One main cause is driver fatigue. These guys are driving long distances, sometimes longer than they should, sometimes on less sleep than they should. Fatigue can definitely result in wrecks. The second cause would be alcohol or drug use, followed by poor training, and speeding. Keep in mind that while a car could legally be doing 70 miles an hour down the highway, semis are usually required to set their maximum speed lower than that. If they are doing the same speed that a car is doing down the highway, particularly in rainy conditions, this can often lead to wrecks. Finally, there’s distracted drivers. Whether it is the driver of the truck or the other vehicle who is distracted, distracted driving is never a good thing on the roadway.

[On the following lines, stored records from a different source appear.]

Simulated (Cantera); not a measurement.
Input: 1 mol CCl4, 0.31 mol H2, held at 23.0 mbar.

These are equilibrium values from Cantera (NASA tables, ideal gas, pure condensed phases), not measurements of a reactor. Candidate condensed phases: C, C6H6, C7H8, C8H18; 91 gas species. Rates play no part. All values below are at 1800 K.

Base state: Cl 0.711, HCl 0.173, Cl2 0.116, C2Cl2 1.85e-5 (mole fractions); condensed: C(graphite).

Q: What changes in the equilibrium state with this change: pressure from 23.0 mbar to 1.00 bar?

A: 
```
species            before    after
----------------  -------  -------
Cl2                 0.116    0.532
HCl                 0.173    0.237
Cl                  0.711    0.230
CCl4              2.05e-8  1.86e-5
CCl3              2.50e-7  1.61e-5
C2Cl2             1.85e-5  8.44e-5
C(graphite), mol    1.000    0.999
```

When you are talking about a semi-truck versus a car, it’s not unreasonable to think that death is well within the realm of possibility. Short of death, we see traumatic brain injuries (TBIs), internal bleeding, broken bones, and then anything up to and not as severe as that. That’s not to mention something most people don’t think about: the psychological trauma of being in a wreck and the fear that comes afterwards. Even getting back in your vehicle after being involved in a wreck, particularly one that was outside of your control, can be extremely difficult.
If the truck driver is 100% at fault, liability will fall on the insurance of the truck, which should step in to cover the damages. Obviously, it’s the truck driver who is literally responsible, plus their company that they worked for, but it’s going to be the insurance covering the vehicle that is going to step in and cover the damages.
The only time that filing a claim against an out-of-state vehicle (whether it’s a truck or something else) becomes complicated is when there’s been a hit and run and we have a license plate number but no insurance was listed on the police report. It’s very difficult for us to find insurance on vehicles that are out of state. For commercial vehicles and semi-trucks, we typically know they are going to have coverage on them, and it will be listed on the police report. Even your own personal auto insurance might be carried by an out-of-state carrier, so it’s not a problem for a semi-truck to be based in another state.